There is no personal God for Christianity so faith in God is meaningless. Christianity is concerned with the path to conscious evolution provided by the efforts of the Christ and enabled by the Holy Spirit.

Modern secularized biblical translations do not distiguish between belief IN Christ and the faith OF Christ. The KJV gets it right
Galatians 2:16King James Version (KJV)
16 Knowing that a man is not justified by the works of the law, but by the faith of Jesus Christ, even we have believed in Jesus Christ, that we might be justified by the faith of Christ, and not by the works of the law: for by the works of the law shall no flesh be justified.
A person can believe IN anything but the faith OF Christ is a human attribute we have in rudimentary form as a potential. Secularized religion has no concept of the importance of this distinction. The facts you speak of that you accuse me of being ignorant of are things we believe in. They are considered important for worldly matters. The faith OF Christ is what consciously connects levels of reality. There is no reason to deny science. It is concerned with the facts of the world. The faith OF Christ is concerned with the objective quality of a moment. These two paths are complimentary. Science deals with linear time and the faith OF Christ is concerned with the conscious quality of NOW. Only human ignorance can believe them opposed or allow people to have disdain for opinions. Opinions are the way of the world. Why hate the world trapped in darkness? The faith OF Christ offers the conscious inner vertical direction leading to knowledge as described by Plato and freedom of attachments to opinions.

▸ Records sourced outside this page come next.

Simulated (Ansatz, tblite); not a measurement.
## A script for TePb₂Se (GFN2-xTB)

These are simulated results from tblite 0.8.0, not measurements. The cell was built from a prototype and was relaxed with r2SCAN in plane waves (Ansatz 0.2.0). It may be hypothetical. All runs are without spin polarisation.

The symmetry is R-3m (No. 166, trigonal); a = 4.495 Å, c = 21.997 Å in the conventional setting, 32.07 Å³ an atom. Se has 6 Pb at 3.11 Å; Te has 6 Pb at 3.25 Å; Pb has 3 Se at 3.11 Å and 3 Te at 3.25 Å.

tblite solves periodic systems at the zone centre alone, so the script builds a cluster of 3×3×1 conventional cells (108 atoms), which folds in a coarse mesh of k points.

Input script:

It is OK for you to accuse me. It is par for the course. All people who will refer to transcending opinions for the sake of experiencing objective truth will be ridiculed by secularism. Secular religions will consider them not saved and secular humanism will call them lost in fantasy. But the point is that throughout history there have been people open to this conscious vertical direction known in Christianity as the faith OF Christ. They become intolerable for secularism insisting on opposing opinions on what a person should believe IN so must be eliminated.
Dubious
Posts: 4000
Joined: Tue May 19, 2015 7:40 am

Re: Kant's Four Questions

Post by Dubious »

Dubious wrote: Mon Nov 27, 2017 12:14 amKant's philosophy in fact relates mostly to this, the numinous perhaps existing but only comprehensible to humans as abstraction; that's when speculation never ceases and all kind of weird fantasies are created in its wake as paralogisms.
-1- wrote: Mon Nov 27, 2017 2:09 amThanks for the two words: Numinous (I had to look it up) and paralogism (special emphasis on the gism.)

Seriously, these are two really good and useful words, they should be more in circulation than they are.

That said, and I agree with you (except that I don't know Kant, so I can't agree with you on dat, due entirely to my huge ignorance).
I don’t know much about Kant either but it doesn’t take a great deal of study to get in tune with the main outlines of his thought…definitely worth knowing and still valid.
-1- wrote: Mon Nov 27, 2017 2:09 amBut there are some aspects in my life which are not concerned with god or spirituality, yet they are numinous.
I’ve long been convinced that god and the spirituality invoked by that concept are actually impediments to discovering and experiencing the numinous.
-1- wrote: Mon Nov 27, 2017 2:09 amFor instance, that I fully buy Ludwig van Beethoven's maxim, which went something like this (I can only find English translations of it, which bastardize the original, so the inaccurate version of my obscured memory I believe is just as good as any other English ones) :

"Music is the language of a world which understands us, but which we will never understand."
I think the quote you’re referring to is this one...
"Music is the one incorporeal entrance into the higher world of knowledge which comprehends mankind but which mankind cannot comprehend.”

...but to my mind a more profound expression of that is as Wagner symbolized in Parsifal who “is on his way to the temple of the Grail Knights and says: “I hardly move, yet far I seem to have come”, and the all-knowing Gurnemanz replies: “You see, my son, time turns here into space”.

An example of how music can hold time in suspension to reveal that which earns for release would be something like this…https://www.youtube.com/watch?v=9680zhMmIqM

The numinous reveals itself as an inflation of feeling which anchors the moment causing time to compress blending itself into space; it inverts time, so to speak, to make the “outer reaches of inner space”, (to slightly paraphrase Joseph Campbell), much more palpable. In fewer words, the numinous is an instance of psychic compression music being one its most potent catalysts.